A plume from unprecedented blazes is forecast to reach Alaska as fires rage for a third month.
A cloud of smoke and soot bigger than the European Union is billowing across Siberia as wildfires in the Arctic Circle rage into an extraordinary third month. A spate of fires in northern Russia, Alaska, Greenland and Canada discharged 50 megatons of carbon dioxide in June and 79 megatons in July, far exceeding the previous Arctic record.
The normally frozen region, which is a crucial part of the planet’s cooling system, is spewing carbon dioxide into the atmosphere and worsening the manmade climate disruption that created the tinderbox conditions.
The UN’s World Meteorological Organization (WMO) said the wildfire smoke covers more than five million square kilometres (more than 1.2 billion acres or 500 million hectares), a size larger than the European Union, which is about 4.5 million square km or 1.1 billion acres or 450 million hectares.
Russian president, Vladimir Putin called in the army last month to combat the fires, while the four regions of Siberia declared a state of emergency.
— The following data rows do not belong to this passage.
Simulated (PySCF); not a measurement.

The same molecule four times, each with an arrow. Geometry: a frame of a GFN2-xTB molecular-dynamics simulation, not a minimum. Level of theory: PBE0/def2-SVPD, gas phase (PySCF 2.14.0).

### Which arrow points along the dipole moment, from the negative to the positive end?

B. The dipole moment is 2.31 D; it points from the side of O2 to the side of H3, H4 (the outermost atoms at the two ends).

It is estimated that the blaze has destroyed 4.3 million hectares in Siberia alone.
Greenpeace Russia wildland fire expert Anton Beneslavskiy said:
“These fires should have been put out at the very beginning but were ignored due to weak policies. Now it has grown into a climate catastrophe that cannot be stopped by human means.
“Russia should increase efforts in forest protection and provide sufficient funding for firefighting and fire prevention.”
On Friday morning residents of the Verkhoyansk area of Siberia awoke to pitch darkness hours after the sun should have risen. By 8am, more than four hours after dawn should have broken, an area the size of Italy was reportedly still under black skies and air temperatures had fallen.
Locals in the sparsely populated sub-Arctic region said the darkness had a yellow tinge, according to the Siberian Times.
The mystery was compounded by the fact a similar phenomenon was observed over three huge areas of Yakutia in July last year.
A resident of the town Verkhoyansk said:
“Is it becoming a weird tradition that every August or July we wake up, panicking, because the sun is off again?”
Weather experts announced the unexpected blackout was likely to be due to a mixture of thick rain clouds combining with smoke from wildfires raging amid soaring temperatures.